Orz - compress better than bzip2 and faster than gzip

#1

https://github.com/richox/orz

orz is an optimized ROLZ/Huffman algorithm based data compressor. for most benchmark data, it is now compressing better than bzip2, and faster than gzip.
orz is under active development. we are looking for ways to improve its performance. very welcome to you to give suggestions and make contributions.

7 Likes
#2

Thanks for making this!

Can it be used as a library and for stream compression like gzip? Eg. Wrap an AsyncRead/AsyncWrite bytestream so it will be compressed/decompressed?

From the table on the repo it looks like the decompression speed is where the competition is though for orz…

#3

What about pbzip2? As I know it use the same algorithm as ordinary bzip2 utility,
but because of parallel execution it is possible to utilize all cores of CPU, so it is n-times faster then bzip2. So orz single-threaded or multi-threaded program?

#4

orz is currently single threaded. it can be made parallelized by simply splitting input data into blocks. just as @najamelan said, i will try to split it into a compression library and cli app in the future, and apply parallelization in cli.

1 Like
#5

It might be useful to implement the parallelization in the library. Clients might be interested in that. You can provide an API where the user can choose whether to use multiple threads or not. I think that with rayon it should be straightforward to have a reliable implementation (I mean cross platform out of the box etc).

You can always hide features like this behind a feature flag to avoid imposing the dependencies on users that don’t need them.

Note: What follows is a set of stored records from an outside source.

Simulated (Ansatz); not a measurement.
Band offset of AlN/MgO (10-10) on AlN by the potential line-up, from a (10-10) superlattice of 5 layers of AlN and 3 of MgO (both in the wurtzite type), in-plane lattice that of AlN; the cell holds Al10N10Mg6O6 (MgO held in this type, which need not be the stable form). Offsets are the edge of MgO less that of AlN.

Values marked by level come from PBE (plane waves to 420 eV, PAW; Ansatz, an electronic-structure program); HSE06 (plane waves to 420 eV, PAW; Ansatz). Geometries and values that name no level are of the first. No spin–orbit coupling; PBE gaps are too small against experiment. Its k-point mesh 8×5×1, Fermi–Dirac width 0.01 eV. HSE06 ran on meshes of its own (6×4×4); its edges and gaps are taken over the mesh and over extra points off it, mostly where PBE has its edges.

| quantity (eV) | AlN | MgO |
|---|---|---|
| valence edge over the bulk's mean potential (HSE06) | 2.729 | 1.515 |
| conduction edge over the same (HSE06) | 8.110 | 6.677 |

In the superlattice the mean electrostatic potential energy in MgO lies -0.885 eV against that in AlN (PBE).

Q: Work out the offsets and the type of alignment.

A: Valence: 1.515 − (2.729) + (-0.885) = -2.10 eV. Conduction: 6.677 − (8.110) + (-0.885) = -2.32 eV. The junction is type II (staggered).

I generally put everything in a lib, except main and clap (command line argument parsing) specific code.

2 Likes
#6

I think you should mention the --silent command line argument within the --help message :nerd_face:

Also, what extension do you suggest for the encoded result? .orz?

Quick test:

encode                                                                                                  
======                                                                                                  
                                                                                                        
time bzip2 for_bzip2.pbrt                                                                               
84.173u 0.255s 1:24.45 99.9%  0+0k 0+99000io 0pf+0w                                                     
time gzip for_gzip.pbrt                                                                                 
18.442u 0.235s 0:18.68 99.9%  0+0k 0+127896io 0pf+0w                                                    
time orz encode --silent for_orz.pbrt for_orz.pbrt.orz                                                  
12.138u 0.194s 0:12.33 99.9%  0+0k 0+111872io 0pf+0w                                                    
                                                                                                        
total 484424                                                                                            
-rw-r--r-- 1 jan users  50687667 Apr 17 11:26 for_bzip2.pbrt.bz2                                        
-rw-r--r-- 1 jan users  65482538 Apr 17 11:25 for_gzip.pbrt.gz                                          
-rw-r--r-- 1 jan users 322597185 Apr 17 11:26 for_orz.pbrt                                              
-rw-rw-rw- 1 jan users  57271395 Apr 17 11:44 for_orz.pbrt.orz                                          
                                                                                                        
decode                                                                                                  
======                                                                                                  
                                                                                                        
time bunzip2 for_bzip2.pbrt.bz2                                                                         
12.664u 0.652s 0:13.32 99.9%  0+0k 0+630080io 0pf+0w                                                    
time gunzip for_gzip.pbrt.gz                                                                            
2.583u 0.312s 0:02.89 100.0%  0+0k 0+630080io 0pf+0w                                                    
time orz decode --silent for_orz.pbrt.orz from_orz.pbrt                                                 
2.986u 0.294s 0:03.28 99.6% 0+0k 0+630080io 0pf+0w                                                      
                                                                                                        
total 1316096                                                                                           
-rw-r--r-- 1 jan users 322597185 Apr 17 11:26 for_bzip2.pbrt                                            
-rw-r--r-- 1 jan users 322597185 Apr 17 11:25 for_gzip.pbrt                                             
-rw-r--r-- 1 jan users 322597185 Apr 17 11:26 for_orz.pbrt                                              
-rw-rw-rw- 1 jan users  57271395 Apr 17 11:44 for_orz.pbrt.orz                                          
-rw-rw-rw- 1 jan users 322597185 Apr 17 11:47 from_orz.pbrt                                             
1 Like